Heartbreak Island hosts are defending the show and people are not happy
- Publish Date
- Thursday, 14 June 2018, 1:42PM
Mark Dye has defended Heartbreak Island's most controversial scene, saying rejection is a daily occurrence for daters in 2018.
The TVNZ 2 reality show, which sees 16 singletons looking for love and prize money in Fiji, has been criticised for depicting dating as a popularity contest.
Most of the criticism has been aimed at a scene in episode one which saw Ella and Tavita announced as the show's least popular contestants in front of their peers.
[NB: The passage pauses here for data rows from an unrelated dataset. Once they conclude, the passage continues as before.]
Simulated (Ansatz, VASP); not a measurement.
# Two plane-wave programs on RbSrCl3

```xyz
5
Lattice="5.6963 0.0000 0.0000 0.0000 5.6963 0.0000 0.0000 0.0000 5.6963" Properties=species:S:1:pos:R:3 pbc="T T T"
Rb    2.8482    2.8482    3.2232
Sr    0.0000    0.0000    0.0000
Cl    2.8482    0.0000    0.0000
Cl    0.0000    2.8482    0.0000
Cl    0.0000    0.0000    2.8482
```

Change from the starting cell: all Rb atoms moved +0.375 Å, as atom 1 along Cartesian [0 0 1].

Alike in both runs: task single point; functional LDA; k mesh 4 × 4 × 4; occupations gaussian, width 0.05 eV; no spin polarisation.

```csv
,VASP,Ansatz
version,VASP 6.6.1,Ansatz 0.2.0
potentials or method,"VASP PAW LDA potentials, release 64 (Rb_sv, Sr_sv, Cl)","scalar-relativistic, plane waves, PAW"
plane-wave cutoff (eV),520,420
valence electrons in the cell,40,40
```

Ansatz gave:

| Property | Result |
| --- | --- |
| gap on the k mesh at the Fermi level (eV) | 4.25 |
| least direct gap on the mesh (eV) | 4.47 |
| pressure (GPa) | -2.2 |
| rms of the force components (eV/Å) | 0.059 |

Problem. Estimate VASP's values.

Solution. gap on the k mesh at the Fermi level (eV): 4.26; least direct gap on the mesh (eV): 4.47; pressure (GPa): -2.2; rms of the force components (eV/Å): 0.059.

TVNZ said the show depicted "the realities of dating in a Tinder age" - a stance backed up by the show's host.
In a new blog post, Dye said the show depicted exactly what was happening in real life.
"For those of us still in the dating pool, this rejection is a daily occurrence," wrote Dye.
"For those of us still swimming in the pool, this is our lives."
Dye said he'd been dismissed in exactly the same way as Ella and Tavita by potential dates himself.
"I’m bloody awesome. I have an incredible personality, can cook and clean, have amazing family and friends, an alright career, and yet hundreds have declined me on Tinder because of the way my eyes are deposited in my face and the size of my ears in proportion to my nose," Dye wrote.
"It sucks. But again it is reality, and you know what, it is nothing new!"
He said Ella and Tavita's problem wasn't themselves but their photos and "the way they marketed themselves".
He called being judged on the way you looked a "time-old tradition".
"The bar in the 80s worked the same as the dance hall in the 30s. The ‘hotties’ got the whatever or whoever they wanted while the ‘uglies’ or those deemed ‘not as attractive’ languished in corners," he wrote.
Dye's co-host Matilda Rice was forced to release her own statement after a barrage of online abuse came her way following the show's debut.
Rice told viewers she'd "had enough" of the abuse and pleaded with them to stop.
"I have been absolutely inundated with messages and comments and tweets telling me I am a bad person," said Rice in her Instagram story after deleting her initial post.
"The absolute barrage of hate I got on social media last night and today was like awful. I felt like shit, I felt like absolute shit."